Sumba Retreat Kerewe
The lush coconut grove and grounds at Sumba Retreat

Our Story

How Sumba Retreat began

Turquoise lagoon, West Sumba

Arrival, 2018

A coastline with nothing on it

In 2018 Allan Fraser came over the last ridge above Pantai Kerewe and found an empty shore: a long arc of sand, the Indian Ocean breaking clean offshore, and not a single roofline between the palms and the water. He stayed longer than he meant to. By the time he left, the decision had already made itself. He would build here, carefully, and leave the coastline as close to how he found it as a place with guests can be.

“We did not want to improve the view. We wanted to be allowed to sit inside it.”

Traditional Marapu village, Lamboya

The Marapu

Rooftops that point at the ancestors

West Sumba still keeps Marapu, the ancestral religion that orders village life here. You read it first in the architecture: tall thatched roofs drawn up into a sharp peak, a high interior left for the spirits of the family. The villas borrow that line on purpose. The silhouette you see from the beach is not decoration, it is a quiet nod to the villages a few minutes inland, and to the people who have lived on this land far longer than any of us.
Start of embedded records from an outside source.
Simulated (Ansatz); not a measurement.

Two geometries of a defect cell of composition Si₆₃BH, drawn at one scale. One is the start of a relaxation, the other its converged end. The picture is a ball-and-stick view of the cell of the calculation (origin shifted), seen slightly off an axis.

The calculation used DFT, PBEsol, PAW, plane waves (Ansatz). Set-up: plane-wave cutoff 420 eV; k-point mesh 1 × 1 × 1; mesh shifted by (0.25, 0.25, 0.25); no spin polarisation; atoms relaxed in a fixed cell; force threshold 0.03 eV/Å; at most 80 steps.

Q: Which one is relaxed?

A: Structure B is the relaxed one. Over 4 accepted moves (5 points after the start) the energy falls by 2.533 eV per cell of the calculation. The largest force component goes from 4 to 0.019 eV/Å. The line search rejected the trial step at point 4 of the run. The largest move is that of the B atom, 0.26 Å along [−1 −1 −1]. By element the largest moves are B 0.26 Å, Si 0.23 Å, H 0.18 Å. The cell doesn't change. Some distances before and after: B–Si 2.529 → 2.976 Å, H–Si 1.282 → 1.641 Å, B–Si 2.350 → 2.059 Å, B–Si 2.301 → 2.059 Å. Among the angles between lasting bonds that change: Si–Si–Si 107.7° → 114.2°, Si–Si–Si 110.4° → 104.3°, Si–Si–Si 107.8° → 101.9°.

Surfers walking the beach at dawn

Why this coastline

The reason is the water

Pantai Kerewe faces open ocean, and the surf arrives with the order of a place that swell has been finding for a long time. At dawn the tide pulls back to leave warm pools across the reef shelf, and for an hour the beach belongs to whoever is awake. By mid morning the wind turns the surface to glass. This is the rhythm the retreat is built around. Everything else is just somewhere comfortable to wait for the next tide.

A retreat, not a resort

Seven private villas, not seventy rooms. The people who look after the place are from the villages around it, and the work stays here. We build light, take little, and try to give the coastline back at the end of each day in the state we borrowed it. A retreat is a place you leave quieter than you arrived. That is the whole idea.